AR# 8350


JTAG, BSDL - What is BSDL, and how do I read a BSDL file?


What is the origin of BSDL? How is BSDL used, and how is it read?


Several data formats have emerged that allow IEEE 1149.1 to be successful and well-supported by tools. Boundary-Scan Description Language (BSDL) is one of them.

Current BSDL files are available for download at:

The following excerpt is taken from the Texas Instruments web site at:


In 1990, the IEEE 1149.1 standard was approved, and implementation of the standard accelerated. As more people became aware of and used the standard, the need for a standard method for describing IEEE 1149.1-compatible devices was recognized. The IEEE 1149.1 working group established a subcommittee to develop a device description language to address this need.

The subcommittee has since developed and approved an industry standard language called Boundary-Scan Description Language (BSDL). BSDL is a subset of VHDL (VHSIC Hardware Description Language) that describes how IEEE 1149.1 is implemented in a device and how it operates. BSDL captures the essential features of any IEEE 1149.1 implementation. BSDL was approved in 1994 as IEEE Std. 1149.1b.

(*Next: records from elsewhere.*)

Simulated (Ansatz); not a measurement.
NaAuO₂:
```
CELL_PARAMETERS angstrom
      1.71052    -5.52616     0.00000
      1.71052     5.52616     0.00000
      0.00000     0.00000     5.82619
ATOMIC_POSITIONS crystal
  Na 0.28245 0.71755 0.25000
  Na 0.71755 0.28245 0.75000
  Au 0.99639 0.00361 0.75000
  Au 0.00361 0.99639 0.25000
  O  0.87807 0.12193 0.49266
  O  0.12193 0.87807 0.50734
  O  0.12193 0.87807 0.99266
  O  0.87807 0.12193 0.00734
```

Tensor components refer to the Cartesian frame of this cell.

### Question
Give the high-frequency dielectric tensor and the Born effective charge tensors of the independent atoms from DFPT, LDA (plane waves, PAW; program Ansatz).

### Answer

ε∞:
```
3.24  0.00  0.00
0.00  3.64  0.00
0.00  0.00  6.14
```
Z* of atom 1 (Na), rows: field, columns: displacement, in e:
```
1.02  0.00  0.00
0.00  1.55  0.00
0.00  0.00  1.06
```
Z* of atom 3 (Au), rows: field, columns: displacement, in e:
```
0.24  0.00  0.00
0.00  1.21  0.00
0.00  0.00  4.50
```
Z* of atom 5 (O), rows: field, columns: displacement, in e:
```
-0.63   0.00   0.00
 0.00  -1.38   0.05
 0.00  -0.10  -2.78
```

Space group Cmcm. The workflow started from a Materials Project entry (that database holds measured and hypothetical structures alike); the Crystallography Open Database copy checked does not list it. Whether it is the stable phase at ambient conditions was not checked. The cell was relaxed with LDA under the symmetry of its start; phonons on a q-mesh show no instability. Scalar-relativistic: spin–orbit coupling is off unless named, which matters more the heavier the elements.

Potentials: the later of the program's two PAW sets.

The IEEE 1149.1 is a structured design-for-test approach well-suited for tools and automation. Tools developed to support the standard can control the TAP (Test Access Port) if they know how the boundary-scan architecture was implemented in the device. Tools can also control the I/O pins of the device. BSDL provides a standard machine and human-readable data format for describing how IEEE 1149.1 is implemented in a device.

How is a BSDL file used?

Many IEEE 1149.1 tools already on the market support BSDL as a data input format. These tools offer different capabilities to customers implementing IEEE 1149.1 into their designs, including board interconnect Automatic Test Pattern Generation (ATPG) and Automatic Test Equipment (ATE).

When you use tools that support BSDL, you can often obtain BSDL from your semiconductor vendor. This can result in significant time and cost savings.

Teradyne estimates that creating in-circuit test patterns for a leading microprocessor normally may require as much as seven weeks' time:

- One week to study the device

- Four weeks to develop in-circuit test patterns

- Two weeks to verify the patterns on ATE

The development cost estimate for this approach is $14,000.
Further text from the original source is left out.